As complex servicing issues regarding non-borrowing spouses continue to challenge reverse mortgage originators, servicing experts offered their guidance on updates to Home Equity Conversion Mortgage servicing at the National Reverse Mortgage Lenders Association conference last month.
As many loan originators continue to be a main source of loan-related support long after the reverse mortgage is originated, Gail Balettie, senior vice president at Celink, said it is important for loan originators to be familiar with all of the updates.
“We all understand that borrowers are going to call you first. You were the ones who got them the loan, you sat at the kitchen table with them and in a lot of cases you remained friends with them,” she said.
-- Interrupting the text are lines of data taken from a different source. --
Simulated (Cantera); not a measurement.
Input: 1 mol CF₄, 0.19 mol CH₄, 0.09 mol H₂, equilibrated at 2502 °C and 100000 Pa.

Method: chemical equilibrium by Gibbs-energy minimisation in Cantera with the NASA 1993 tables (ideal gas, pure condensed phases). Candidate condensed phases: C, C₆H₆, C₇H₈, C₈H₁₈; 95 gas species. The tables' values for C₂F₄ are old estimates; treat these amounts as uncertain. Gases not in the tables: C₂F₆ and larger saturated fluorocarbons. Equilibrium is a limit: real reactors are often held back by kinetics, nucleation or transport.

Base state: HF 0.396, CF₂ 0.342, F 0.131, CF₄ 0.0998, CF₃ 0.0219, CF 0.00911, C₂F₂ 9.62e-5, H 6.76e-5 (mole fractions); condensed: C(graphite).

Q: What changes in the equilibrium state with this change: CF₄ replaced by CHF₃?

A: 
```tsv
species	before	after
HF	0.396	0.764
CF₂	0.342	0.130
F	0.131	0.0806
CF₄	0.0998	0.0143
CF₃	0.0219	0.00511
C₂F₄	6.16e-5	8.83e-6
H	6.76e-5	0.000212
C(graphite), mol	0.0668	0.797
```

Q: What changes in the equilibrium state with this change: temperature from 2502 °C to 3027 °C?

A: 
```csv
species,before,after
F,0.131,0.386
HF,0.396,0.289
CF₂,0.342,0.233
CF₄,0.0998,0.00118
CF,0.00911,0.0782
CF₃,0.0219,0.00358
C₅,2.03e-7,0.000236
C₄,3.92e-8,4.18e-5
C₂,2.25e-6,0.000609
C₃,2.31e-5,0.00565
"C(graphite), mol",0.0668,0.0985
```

One of the main sources of servicing confusion surrounds non-borrowing spouses and how to ensure they can remain in the home after their borrowing spouse passes away. Thanks to protections HUD put in place for loans originated after August 4, 2014, HECMs are safer for these non-borrowing spouses — but they must meet all eligibility requirements.
“It’s kind of like you’ve qualified for the Olympics, but you still have to win the race,” Leslie Flynn, senior vice president of Reverse Mortgage Solutions, Inc. said.
Among other items, the requirements include providing a death certificate and agreeing to continue paying taxes and insurance. Flynn especially emphasized the requirement that states the non borrowing spouse has 90 days to obtain marketable title or legal right to the property — emphasizing the importance of the timeline.
“Let’s say the non-borrowing spouse came off title or she is on the title but in that state to perfect your legal right, you must probate,” she said. “This step is what catches most people by surprise. They think because they are in the document they are clear, and they are not. They still need to prove they inherited that property or in some way have a lifetime estate to remain on that property.”
And 90 days is a hard and fast rule.
“If you are advising your new non-borrowing spouses you need to remind them that time is of the essence and it’s a big deal — because lots of people think they are totally safe because they originated after August 4, 2014,” she said.
For loans originated before August 4, 2014 — which Flynn said is the preponderance of cases — no provision was in place for these spouses. So HUD provided the opportunity for relief in the form of a Mortgagee Optional Election (MOE). Interested non-borrowing spouses must meet their own set of requirements and submit a packet of required information to HUD. If they are approved, they step into the place of the borrower upon the borrower’s death.
Required information for the MOE includes social security and death certificate, and they also have the same strict 90 days to obtain marketable title or the legal right to the property.
‘“For those of who never dealt with a non-borrowing spouse that has been told they missed the 90-day requirement and as a result you’re going to have to foreclose on the home because the package has been denied by HUD, it is a very, very sad message and it’s not always received without some form of litigation on the other side,” Flynn said.
The servicers on the panel said borrowers could preemptively put the non-borrowing spouse on the title ahead of time to have this part of the timeline is completed.
Servicers said there are a few more important non-borrowing spouse details to remember:
-The youngest borrower is already considered in the the calculation of the PLF factor so additional funds are not a possibility
-A non-borrowing spouse can only stay in the house if the borrower dies — not for other circumstances, such as the borrower moving out to go to a care facility for more than a year.
-Once the borrower dies, remaining funds or LESAs cannot be accessed by the non-borrowing spouse. “Any LESAs that were made are not available,” Flynn said.